Unicoi school board votes 5-1 to stop using accreditation process

Brad Hicks • Apr 13, 2012 at 6:24 AM

ERWIN — With a growing list of requirements that have been added to principal responsibilities, officials in the Unicoi County School District have discussed items that school principals are currently doing that could be ceased.

On Thursday, the Unicoi County Board of Education voted to put an end to one of these processes.

By a 5-1 vote, the board voted to stop using the AdvancED/SACS accreditation process for all schools within the district. Board member Bo Shadden cast the dissenting vote.

According to its website, AdvancED is an accreditation institute that serves more than 30,000 public and private schools across the U.S. and in more than 70 countries that educate more than 16 million students.

Unicoi County Director of Schools Denise Brown said Dr. Mickey Hatcher, the school district’s director of federal programs, who oversees the process, has also recommended the school system stop using the AdvancED/SACS process. She also said the district’s principals feel other improvement processes being utilized by the school system are more effective.

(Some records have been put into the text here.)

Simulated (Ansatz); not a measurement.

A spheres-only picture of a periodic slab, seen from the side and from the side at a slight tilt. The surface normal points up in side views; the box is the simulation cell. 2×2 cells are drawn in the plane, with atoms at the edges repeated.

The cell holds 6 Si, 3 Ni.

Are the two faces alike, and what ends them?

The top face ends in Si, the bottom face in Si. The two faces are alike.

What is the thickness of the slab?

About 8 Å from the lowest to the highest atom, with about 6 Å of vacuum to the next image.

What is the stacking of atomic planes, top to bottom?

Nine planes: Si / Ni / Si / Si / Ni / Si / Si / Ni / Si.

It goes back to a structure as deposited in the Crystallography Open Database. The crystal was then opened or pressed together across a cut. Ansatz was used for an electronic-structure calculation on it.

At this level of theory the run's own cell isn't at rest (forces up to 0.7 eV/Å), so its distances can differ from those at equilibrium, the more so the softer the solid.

“I am recommending we continue with our improvement efforts through the state’s schoolimprovement process, and that will include the recently approved Tennessee waiver,” Brown said.

Brown also gave several reasons behind this recommendation. First, she said, AdvancED accreditation is based on the assessment of standards and indicators, student performance and the perceptions of teachers, parents and students. This is already done through the Tennessee School improvement Process, Brown said.

AdvancED also offers six status levels, which ranging from excellence to probation. Districts and schools seeking to attain the two highest status levels — excellence and distinction — must apply and must complete a yearly accreditation progress report.

“Which, with all our principals have to do now, is something that’s just almost impossible,” Brown said.

Brown said school system officials also contacted regional and out-of-state universities to see if AdvancED accreditation plays a role in student admissions and were advised that it does not. Brown said this is based more on ACT or SAT scores.

“(The universities) stated that they consider whether or not it is a public school, their past experiences with the school or school reputation, and most importantly the accomplishments of the individual that is applying,” Brown said.

Brown said school officials were also advised AdvancED accreditation plays no role in the acceptance of credit schools located both in the state and out-of-state. She also said the AdvancED Office is no longer located in the Tennessee Department of Education, and its process and the state’s improvement processes are now separate.

Brown said school officials see “no benefit” in continuing the AdvancED accreditation process.

“With the new waiver through the Tennessee Department of Education, with the Tennessee Diploma Project, with the school improvement plans, we’re going above and beyond what is required of this, and this comes as a whole-hearted recommendation from me, from our principals and our supervisors,” she said.